Day 38

Day 38 of 100 intentional, reflective steps.

Lord, I believe in You; increase my faith.

I trust in You; strengthen my trust.
I love You; let me love You more and more.
I am sorry for my sins: deepen my sorrow.
I worship You as my first beginning.
I long for You as my last end;
I praise You as my constant helper.,
and call on You as my loving protector.
Guide me by your wisdom,
correct me with Your justice,
comfort me with Your mercy,
protect me with Your power.

– Pope Clement XI (1699-1721)

Day 27

Day 27 of 100 intentional, reflective steps.

I wandered the airport participating in a weird cat and mouse game.  A dozen or so people walked crooked lines, crisscrossing through the terminal. Our eyes darted here and there across the ground and up the walls. We walked with the attentiveness of one looking to avoid bugs skittering about. But it wasn’t critters we were looking for. Looking like odd little critters ourselves, each one dragging a corded tail, we just wanted power.

There were a variety of outlets under the seats and on the walls but it seemed that 80% of them were non functional and only a small percentage of the ones that appeared to be working actually were.  You know, kind of like constructions crews?  Only one out of 12 seems to be doing anything.  I finally landed on one that actually made the Harry Potter lightening signal on my phone light up and felt like I had won the electric lottery.  I plugged in and plopped down. My copping a squat here quickly turned our game of cat and mouse into one of sardines.  I was joined by three others who also “plugged in” with a sigh of relief.  I was happy to share my powered oasis with these strangers.

It occurs to me that any perceived source of power or strength can serve as a similar oasis. Take faith for instance. So often we can get ridiculed for sharing our faith with other people.  The reason I share my faith is because it is a shared source, ENDLESS source, of power, strength and hope for me.

Some day in the future these writings may be a similar source of power for others who are working through some of the same challenges I am. Who knows? However, currently what this writing has done for me is create a beautiful pool of people who are honoring my risk of being vulnerable and honest by cheering me on. It has been such a raw joy to find new companions and renewed faith in “old” ones through my 100 days.

27 days in and still writing.

Day 7

Day 7 of 100 intentional, reflective steps.

I was raised in a religious environment that led me to believe if I wasn’t striving in my faith, in almost an angsty way, that I was moving backwards. If I wasn’t moving forward then I was regressing.  Stillness meant spiritual death. This is where I take my leave with faith that demands I strive in order to succeed.
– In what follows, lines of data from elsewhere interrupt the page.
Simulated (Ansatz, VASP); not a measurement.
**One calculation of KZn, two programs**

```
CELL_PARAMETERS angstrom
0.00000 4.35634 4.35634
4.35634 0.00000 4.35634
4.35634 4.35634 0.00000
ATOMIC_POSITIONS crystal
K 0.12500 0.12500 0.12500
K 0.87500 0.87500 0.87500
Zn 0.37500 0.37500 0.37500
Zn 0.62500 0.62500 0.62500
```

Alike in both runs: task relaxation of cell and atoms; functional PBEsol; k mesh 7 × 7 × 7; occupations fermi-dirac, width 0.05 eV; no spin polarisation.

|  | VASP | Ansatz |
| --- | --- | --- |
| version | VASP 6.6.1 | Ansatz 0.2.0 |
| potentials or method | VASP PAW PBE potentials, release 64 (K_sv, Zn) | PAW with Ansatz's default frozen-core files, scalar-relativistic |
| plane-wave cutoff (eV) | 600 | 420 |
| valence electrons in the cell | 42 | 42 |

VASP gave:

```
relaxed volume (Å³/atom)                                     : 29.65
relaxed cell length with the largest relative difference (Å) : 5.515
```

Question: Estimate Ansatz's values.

I find peace in the stillness because I know God is there. It is in the blackness, the quiet and the silence that I am secure because it is where I feel the most held. There is no distraction of myself and my own feeble attempts to win the grace of One who gives it freely.

This year has been that stillness. I have not been working at my faith but thankfully it is is working on me. I have come to know it in a deeper way than I ever thought possible.

Activity report! Finally. I took a walk today. Now I am filled with the overconfidence that western immediate gratification tempts us with. My struggle to be disciplined in all areas of life is not so much in the starting. It is in the continuing. One day at a time, one right decision at a time. No room for guilt trips and failure speak

Day 5

Day 5 of 100 intentional, reflective steps.

Things that others may take for granted are not constants for me.  Take parents for instance. Most people have a single set of parents, like ’em or not. Not me. I had birth parents. Then I had adoptive parents. Then adoptive parents. (Yes. Another set.) Then step parents. Then  guardianparentsfosterparentsguardianparents. Then I had parents in law. Yup that’s 6+ sets.

However ever since the third set of parents took charge there has been one constant in my life.  I have been in church every week of the last forty-ish years, except in cases of long illness or travel.  It has been a place of comfort, familiarity, tradition, relationship, fun, laughter, tears, work, play, and learning.

I love the church so much I became part of leading it because I thought, with proper leadership, it had the power to change the world! To date I have worked at seven church, three of which I helped start from scratch, plus countless other churches as a guest speaker or consultant. Perhaps this is is my non-spandex/capewearing/superhero way of being a part of changing the world? I love it and it has been a steady pillar in my crazy life.  

Until last year.
Last August, at the direction of loving, astute supervisors and with very little warning, I walked out of a church I birthed and never returned.  I had to walk away to save myself. For months I cried deep, wrenching sobs every sunday. I was white hot angry at pastors who whined about their jobs and was booger green jealous at those churches that seemed to thrive even under weak, careless or (what was that Pence word?) oh, “feckless” leadership. I still tear up when I think of those people and duck around corners when I see them because I don’t feel I can talk without tearing up and making us all feel uncomfortable.
But it isn’t just my church I got cut off on. It seems to be every church. When I try and visit church I shake, break into cold sweats, am over the top anxious and due to naseau feel ready to toss my communion wafers and grape juice. I have tried arriving late so I don’t have to interact, earplugs and several other calming techniques, to no avail. “Why does this happen?”, people ask me. I don’t fecking (pence word) know, anymore than I know how to fix it. I hate it and feel like I am being unjustly kept from oxygen. 
Without the life raft and ritual of church I am still adrift but finding patience to wait for my health to catch up with my hope. I have had to remind myself that going to church doesn’t equal faith; that’s just ritual. It has re-prioritized my relationship with God to be what it always should have been, focused on Christ not on the gathering of people. I can now focus on what I have and not what I’ve lost, the beautiful collective expression of faith.   
So, relax people. My not going to church doesn’t mean I’m going straight to hell, just to starbucks. Judge that coffee snobs, not my faith.